Setup:
- AWX deployed in Kubernetes using awx-operator (in Region1 and Region2).
 - Both AWX deployments use a shared PostgreSQL cluster deployed across both regions.
 - Database cluster details:
- DB1 (Region1)
 - DB2 (Region1)
 - DB3 (Region2)
 - PGAF (Postgres Auto Failover) in Region2
 
 - DBs are configured so that:
- Only one DB is Primary (read-write) at any time.
 - The other two are Standby (read-only) and in sync.

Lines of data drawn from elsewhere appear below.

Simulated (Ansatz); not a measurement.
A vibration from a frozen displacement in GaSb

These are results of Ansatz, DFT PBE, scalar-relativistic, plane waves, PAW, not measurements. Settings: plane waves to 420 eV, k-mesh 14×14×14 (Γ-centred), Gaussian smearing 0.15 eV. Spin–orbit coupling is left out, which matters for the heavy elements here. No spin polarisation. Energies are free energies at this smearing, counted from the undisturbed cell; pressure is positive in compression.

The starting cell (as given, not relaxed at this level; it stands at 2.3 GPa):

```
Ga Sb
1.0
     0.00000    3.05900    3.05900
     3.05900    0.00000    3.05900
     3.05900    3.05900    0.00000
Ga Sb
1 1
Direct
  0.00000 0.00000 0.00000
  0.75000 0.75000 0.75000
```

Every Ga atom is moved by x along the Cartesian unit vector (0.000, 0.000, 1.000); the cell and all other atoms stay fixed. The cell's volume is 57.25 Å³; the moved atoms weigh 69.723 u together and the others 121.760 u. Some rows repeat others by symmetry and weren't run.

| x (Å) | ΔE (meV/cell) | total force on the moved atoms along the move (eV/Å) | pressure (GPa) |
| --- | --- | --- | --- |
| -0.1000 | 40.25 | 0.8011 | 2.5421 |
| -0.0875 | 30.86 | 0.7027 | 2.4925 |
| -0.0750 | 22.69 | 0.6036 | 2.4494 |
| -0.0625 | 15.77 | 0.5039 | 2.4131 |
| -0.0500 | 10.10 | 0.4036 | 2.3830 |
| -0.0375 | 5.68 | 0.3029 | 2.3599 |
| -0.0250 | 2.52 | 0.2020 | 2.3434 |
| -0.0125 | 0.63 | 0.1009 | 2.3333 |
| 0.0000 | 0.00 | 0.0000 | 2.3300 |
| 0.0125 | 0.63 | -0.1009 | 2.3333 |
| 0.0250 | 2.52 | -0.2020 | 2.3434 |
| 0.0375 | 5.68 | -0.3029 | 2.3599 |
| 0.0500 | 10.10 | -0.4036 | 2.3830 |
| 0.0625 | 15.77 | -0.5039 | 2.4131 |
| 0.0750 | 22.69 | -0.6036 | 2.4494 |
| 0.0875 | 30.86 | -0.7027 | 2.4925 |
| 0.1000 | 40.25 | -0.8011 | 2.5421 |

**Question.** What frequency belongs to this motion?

 - A cron job runs every minute on all DB nodes to promote a new primary during failover/switchover.
 
 - AWX connects to the database through pgpool on port 
51902 
Observed behavior:
- During failover from DB2 → DB1:
- New DB becomes Primary within ~59s.
 - AWX successfully reconnects in ~1 minute. 

 
 - During failover from DB1 → DB2:
- New DB becomes Primary within ~59s.
 - But AWX takes ~15 minutes or more to detect and reconnect to the new primary. 

 
 
Troubleshooting / Attempts so far:
- Specified all three DB IPs in AWX connection string → no improvement.
 - Set 
PGCONNECT_TIMEOUT=10→ no improvement. - Manually restarted AWX deployment pods (
rollout restart) → issue still persists. 
Problem:
Failover detection is inconsistent. AWX reconnects quickly in one direction (DB2 → DB1) but takes ~15 minutes in the other direction (DB1 → DB2).
Ask:
Has anyone seen similar behavior with AWX and PostgreSQL failover (with pgpool/PGAF)?
- Why might AWX detect failover faster in one direction but not the other?
 - Are there recommended AWX/Postgres/pgpool settings to improve failover detection and reconnection times?